Heather
I'd rather be outdoors hiking or doing my digital art than... I dunno
even what people do- watch desperate house wives and American idol or something?
I'd rather be inappropriately cold to an event than get caught up and dramatize
it (this annoys people, I've found). I am not afraid to speak the truth to
whomever I feel needs it spoken to them (this also annoys people).
Honestly though, I do wear makeup, have hair to my waist, I hardly have
anything in my closet that isn't dry-clean only, and I'm a hell of a baker, but
I like contrast. I don't think that I need to fit into a mold.
I am an atheist/Taoist, but I get along with old lushes and old church
ladies equally. I try to keep myself to a high standard (of what I think
is important); good health, volunteering, keeping an open mind and being careful
to not trouble others unnecessarily, and working hard. But I also love
dirty hard rock and roll, crazy sex, drunken nights, and have a dark and
just plain old twisted sense of humor. I don't judge things as wrong just
because an institution or a law says that it is wrong.

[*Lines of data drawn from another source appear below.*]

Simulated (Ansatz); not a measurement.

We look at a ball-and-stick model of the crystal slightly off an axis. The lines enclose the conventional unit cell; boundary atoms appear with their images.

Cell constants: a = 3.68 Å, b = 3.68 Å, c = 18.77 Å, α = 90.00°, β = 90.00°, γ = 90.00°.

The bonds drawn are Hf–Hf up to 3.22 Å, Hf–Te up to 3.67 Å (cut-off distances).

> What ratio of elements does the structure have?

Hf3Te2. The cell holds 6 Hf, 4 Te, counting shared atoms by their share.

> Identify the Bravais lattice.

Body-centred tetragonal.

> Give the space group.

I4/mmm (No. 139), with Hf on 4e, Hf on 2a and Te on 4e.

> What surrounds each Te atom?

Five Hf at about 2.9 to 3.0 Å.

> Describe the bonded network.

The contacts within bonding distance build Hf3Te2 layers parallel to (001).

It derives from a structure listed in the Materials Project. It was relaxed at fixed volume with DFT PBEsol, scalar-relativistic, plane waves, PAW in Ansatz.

I've never hated anyone ever in my life... I'm not sure I've been in
love either. I think that qualifies as Heartless... people who hate have too big
a heart, just not that good of one.
I don't always focus so much on duality... hell I try not to focus much on
anything, but I guess I'm describing the part of my personality that I've had
the most trouble connecting with people on. Like a "this is how I am"
declaration of independence from defining who I am for anyone. I never want to
define who I am because it is counter-productive to growing and changing.